This year Dr. Pfaender and the training core team have continued their activities directed toward enhancing the educational experience of the current group of trainees. This year they are supporting 7 students including (names of advisors in parentheses): Pam Birak (Miller); Maiysha Jones (Pfaender); Lina Gao (Swenberg); Rong Jiang (Nylander-French); Stephen Richardson (Aitken); Wenjie Ye (Ball); and Sabrina Powell (Aitken). The core has had several activities for this group and has also included its entire body of students and post-doctoral fellows in some of the training activities.

The trainees are working on a group project to be presented at the Superfund Project Research Symposium that will occur in the spring of 2006. They began this activity in the fall and will report on the occurrence, distribution, fate, exposure routes and health effects of arsenic at this year’s symposium. Each of the students will report on a different aspect of their group’s research on this topic. This has been a regular part of the core’s Annual Symposium and is both a learning experience for the trainees and a chance to build group interaction skills.
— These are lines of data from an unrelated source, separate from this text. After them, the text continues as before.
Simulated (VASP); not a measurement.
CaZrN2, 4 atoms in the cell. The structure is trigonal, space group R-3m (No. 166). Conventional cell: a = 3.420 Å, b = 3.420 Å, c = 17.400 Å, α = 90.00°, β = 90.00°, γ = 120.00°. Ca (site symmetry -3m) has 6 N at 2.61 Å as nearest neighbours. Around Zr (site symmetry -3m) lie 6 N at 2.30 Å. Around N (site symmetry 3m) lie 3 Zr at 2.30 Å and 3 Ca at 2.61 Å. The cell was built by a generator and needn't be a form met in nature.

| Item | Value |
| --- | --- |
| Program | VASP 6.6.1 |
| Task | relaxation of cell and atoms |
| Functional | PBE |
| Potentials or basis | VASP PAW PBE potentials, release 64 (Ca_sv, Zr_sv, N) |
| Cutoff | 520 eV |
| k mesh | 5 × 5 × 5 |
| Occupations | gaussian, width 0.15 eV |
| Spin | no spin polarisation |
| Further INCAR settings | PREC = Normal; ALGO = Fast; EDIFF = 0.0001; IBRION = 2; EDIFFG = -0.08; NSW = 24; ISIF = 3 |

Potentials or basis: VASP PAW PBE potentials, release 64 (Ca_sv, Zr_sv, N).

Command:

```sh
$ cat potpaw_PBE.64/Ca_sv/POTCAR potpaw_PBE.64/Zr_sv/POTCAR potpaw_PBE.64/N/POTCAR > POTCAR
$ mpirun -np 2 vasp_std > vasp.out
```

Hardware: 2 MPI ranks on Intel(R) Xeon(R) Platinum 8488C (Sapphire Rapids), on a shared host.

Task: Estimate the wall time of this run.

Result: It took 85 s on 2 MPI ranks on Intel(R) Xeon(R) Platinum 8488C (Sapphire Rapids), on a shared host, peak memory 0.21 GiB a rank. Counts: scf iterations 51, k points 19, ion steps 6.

Core researchers have begun to include their students in building interactions with the NC Superfund Program in the North Carolina Department of Environment and Natural Resources. Several of their senior Ph.D. students have presented the results of their work at the NCSF group's monthly luncheon seminars. These have been well received by the NCSF staff and have been good experiences for core students. It is the core’s intention to continue this series with a mix of students, post-docs and faculty.

Several of the core’s students participated in the Superfund Basic Research Program Annual Meeting last year. The core had three students attend and present papers.